This is the reason why Chinese products are beating everyone else, and it's also a reason why we need to impose tariff on Chinese products made by workers in inhumane working conditions, e.g. 996.
It really isn’t… Chinese products are beating everyone else because their labor costs are cheaper, period. In the case of newer industries like electric cars, because they are heavily subsidized by the state. I won’t get into the debate of whether this needs to be protected against… Possibly, but a very complex topic. According to the article 996 applies mostly to software products where America is still absolute king of the hill.
I don't think this is true? And the trend seems to be down. Looking around me, my car, phone, home appliances, and most of my furniture were not made in China. My Macbook probably was, but I just read that Apple is moving some production to other countries (like Vietnam).
A lot of random things I own like hand tools were made in China, but they tend to be relatively low-technology products commonly manufactured in many places.
I could be an outlier; certainly there are many electronics items (screens, gaming devices, phones, etc) made in China. But it's not obvious that they're "beating" the competition. Would love to see meaningful statistics.
Yep. Labor laws that can be bypassed by outsourcing+importing are a complete joke, this was known when they were passed, and the resulting "compromise" reflects the reality of who was actually in charge. We need to fix this, but we'll have the same opponents as we had before, so it will be an uphill battle.
It would be pretty funny to see Capitalist America twist Communist China's arm into un-fucking their labor relations. The irony would be palpable. Alas, this is going to be one hell of a tough sell in Capitalist America precisely because we are Capitalist.
> Labor laws that can be bypassed by outsourcing+importing are a complete joke,
All labor laws can be bypassed by importing; it's a natural economic consequence of https://en.wikipedia.org/wiki/Factor_price_equalization . Only restrictions on trade can slow the equalisation of wages across two countries.

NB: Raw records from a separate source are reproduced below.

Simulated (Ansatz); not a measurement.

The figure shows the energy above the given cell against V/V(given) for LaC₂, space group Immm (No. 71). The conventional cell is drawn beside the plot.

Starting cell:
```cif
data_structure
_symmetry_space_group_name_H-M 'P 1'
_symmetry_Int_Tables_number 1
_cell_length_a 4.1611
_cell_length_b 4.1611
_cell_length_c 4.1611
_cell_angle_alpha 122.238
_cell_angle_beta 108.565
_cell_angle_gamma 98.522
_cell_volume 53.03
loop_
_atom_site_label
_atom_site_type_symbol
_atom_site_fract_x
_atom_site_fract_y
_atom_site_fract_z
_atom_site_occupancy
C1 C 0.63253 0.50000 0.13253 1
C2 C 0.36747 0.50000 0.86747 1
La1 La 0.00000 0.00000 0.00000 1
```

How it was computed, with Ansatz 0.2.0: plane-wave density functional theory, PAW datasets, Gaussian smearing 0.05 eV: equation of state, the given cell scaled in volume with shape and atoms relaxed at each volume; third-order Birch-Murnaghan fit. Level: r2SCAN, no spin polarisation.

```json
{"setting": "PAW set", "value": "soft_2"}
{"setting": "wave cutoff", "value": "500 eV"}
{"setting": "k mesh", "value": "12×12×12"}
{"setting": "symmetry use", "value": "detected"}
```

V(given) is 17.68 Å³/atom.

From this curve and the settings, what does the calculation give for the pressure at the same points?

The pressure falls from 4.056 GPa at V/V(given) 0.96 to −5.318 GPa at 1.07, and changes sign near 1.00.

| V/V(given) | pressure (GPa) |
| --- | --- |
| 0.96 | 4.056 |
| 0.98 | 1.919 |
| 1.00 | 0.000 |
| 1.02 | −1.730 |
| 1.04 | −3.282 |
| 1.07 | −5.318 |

What's wrong with restrictions on trade? Alexander Hamilton's 1791 Report on Manufactures spells out why they are so damn important, and this line of thinking ruled American policy for the next 150 years. America industrialized itself using protectionism. It's trade liberalization that is the recent anomaly, although it has now run for enough decades that its promise of "better for everyone, honest!" can be evaluated against reality. The results are in: the benefits accrued to capital, who saw a many-fold return on their assets, and the costs accrued to labor, who saw stagnant wages for decades.
If you want the macroeconomics assessed in detail and the usual apologetics evaluated against evidence, I refer you to "Trade Wars are Class Wars" by Klein and Pettis.